Indian Union Budget 2023 – Doubling of tax on royalty and fees for technical services

The Indian Union Budget 2023-24 received assent of the President of India on 31 March 2023, paving the way for a slew of changes to tax laws, including 64 additional amendments to the initially proposed Finance Bill on 01 February 2023. One of the key amendments impacting non-residents/ foreign companies (not having a permanent establishment in India) is the doubling of withholding tax rate on royalties and fees for technical services (‘FTS’) from the existing 10% to 20%, plus surcharge and cess.

India has been a net importer of technology and high-end services from foreign jurisdictions. In such cases, Indian multinationals pay significant amount of royalties for the use of technologies and also FTS to its related and non-related foreign parties. Income of this nature is considered to have arisen in India and applying the source rule of taxes, withholding tax obligation is in the hands of the Indian payer while remitting any sums which qualify as royalty or FTS. A non-resident/ foreign company has the option to be taxed as per the provisions of Double Tax Avoidance Treaty (‘DTAA’) entered into between India and the country of residence of the non-resident/ foreign company or the Income-tax Act, whichever is more beneficial.

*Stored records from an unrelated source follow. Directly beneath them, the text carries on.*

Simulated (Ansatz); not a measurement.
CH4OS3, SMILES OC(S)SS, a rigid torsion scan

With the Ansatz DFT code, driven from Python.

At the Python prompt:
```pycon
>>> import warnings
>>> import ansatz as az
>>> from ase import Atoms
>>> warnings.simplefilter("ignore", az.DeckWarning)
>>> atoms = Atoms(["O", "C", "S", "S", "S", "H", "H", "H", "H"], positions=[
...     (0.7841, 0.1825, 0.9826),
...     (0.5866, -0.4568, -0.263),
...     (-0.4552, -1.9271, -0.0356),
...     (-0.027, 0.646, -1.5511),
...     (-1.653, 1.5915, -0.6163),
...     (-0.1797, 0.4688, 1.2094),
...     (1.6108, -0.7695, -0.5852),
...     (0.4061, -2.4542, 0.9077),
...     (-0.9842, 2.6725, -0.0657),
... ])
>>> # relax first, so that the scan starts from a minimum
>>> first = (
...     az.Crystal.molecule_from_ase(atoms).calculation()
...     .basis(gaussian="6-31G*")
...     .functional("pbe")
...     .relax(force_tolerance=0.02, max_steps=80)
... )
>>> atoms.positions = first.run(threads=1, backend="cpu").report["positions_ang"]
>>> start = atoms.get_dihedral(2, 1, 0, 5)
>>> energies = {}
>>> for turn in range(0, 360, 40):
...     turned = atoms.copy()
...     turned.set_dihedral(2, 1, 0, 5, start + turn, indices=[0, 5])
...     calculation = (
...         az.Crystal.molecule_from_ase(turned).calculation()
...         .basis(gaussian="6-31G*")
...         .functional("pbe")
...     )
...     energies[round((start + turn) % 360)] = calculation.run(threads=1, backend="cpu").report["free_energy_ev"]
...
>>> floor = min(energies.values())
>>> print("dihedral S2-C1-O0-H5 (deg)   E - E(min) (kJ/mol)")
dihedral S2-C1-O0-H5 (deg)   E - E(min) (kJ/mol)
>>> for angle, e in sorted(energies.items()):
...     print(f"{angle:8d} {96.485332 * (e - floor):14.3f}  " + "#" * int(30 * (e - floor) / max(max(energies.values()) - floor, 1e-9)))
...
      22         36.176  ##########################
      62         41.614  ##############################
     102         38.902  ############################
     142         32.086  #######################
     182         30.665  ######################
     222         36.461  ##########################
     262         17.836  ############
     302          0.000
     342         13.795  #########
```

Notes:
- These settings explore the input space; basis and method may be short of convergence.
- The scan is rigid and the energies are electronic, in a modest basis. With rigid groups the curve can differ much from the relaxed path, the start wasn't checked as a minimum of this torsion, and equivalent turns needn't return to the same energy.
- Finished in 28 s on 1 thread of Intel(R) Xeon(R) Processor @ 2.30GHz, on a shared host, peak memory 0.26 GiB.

Till date, the DTAA rate (in most treaties) and the domestic income tax rate were the same @ 10 percent for royalty/ FTS.  As a matter of fact, the DTAA rates were more beneficial as the domestic withholding rate of 10% attracts surcharge and cess.  Even where the DTAA rates were higher than 10%, beneficial option was always available to adopt the domestic withholding tax rate of 10% (plus surcharge and cess).  Now with the increase in domestic withholding tax rate to 20% (plus surcharge and cess), there will be an additional tax burden on non-residents/ foreign companies from countries where the DTAA rate is higher than 10%.  Example – If the DTAA rate is 15% for royalty/ FTS, withholding tax rate will increase from 10% (prescribed under the erstwhile domestic withholding tax provisions) to 15% (as per the DTAA), as the new domestic withholding tax rate of 20% is now not beneficial.

In addition to the increase in withholding tax rates, additional compliances are required to be undertaken by non-residents/ foreign companies in order to claim a beneficial tax rate under the respective DTAA.  This includes obtaining a Tax Residency Certificate (TRC) from the country of residence and such TRC should contain the requisite information (such as tax identification number, residency period, address, etc.) as prescribed by the India Income Tax Rules.  The non-resident/ foreign company is also required to furnish Form 10F to the Indian payer to disclose the aforementioned details; Form 10F is available and is required to be filled electronically on the Indian Income Tax portal.  Accordingly, to adopt a lower rate under the DTAA, greater compliance obligations arise for both Indian payers as well as foreign recipients.  Illustratively, a non-resident/ foreign company choosing to adopt the DTAA tax rate will be required to undertake the following compliances from an Indian Income tax perspective:

  • Obtaining a Permanent Account Number (PAN) from Indian tax authorities

  • Obtaining a TRC from the respective tax authorities in the resident jurisdiction

  • Filing Form 10F electronically on the India Income Tax Portal

  • Filing an Income Tax Return in India

  • Obtaining Digital Signature Certificate (DSC) to file Form 10F online/ file Tax Return in India

  • Issuing a ‘No Permanent Establishment’ declaration to the Indian paying entity

To summarise, in the case of non-residents/ foreign companies, where the tax treaty provides for a rate higher than 10 percent or in case India does not have a tax treaty with the recipient’s jurisdiction, the change will result in an additional tax burden.  The increase in tax rate is likely to impact certain pass through/ tax transparent entities who may not be able to obtain a TRC in their home jurisdiction and hence may not be eligible to claim the lower DTAA rate.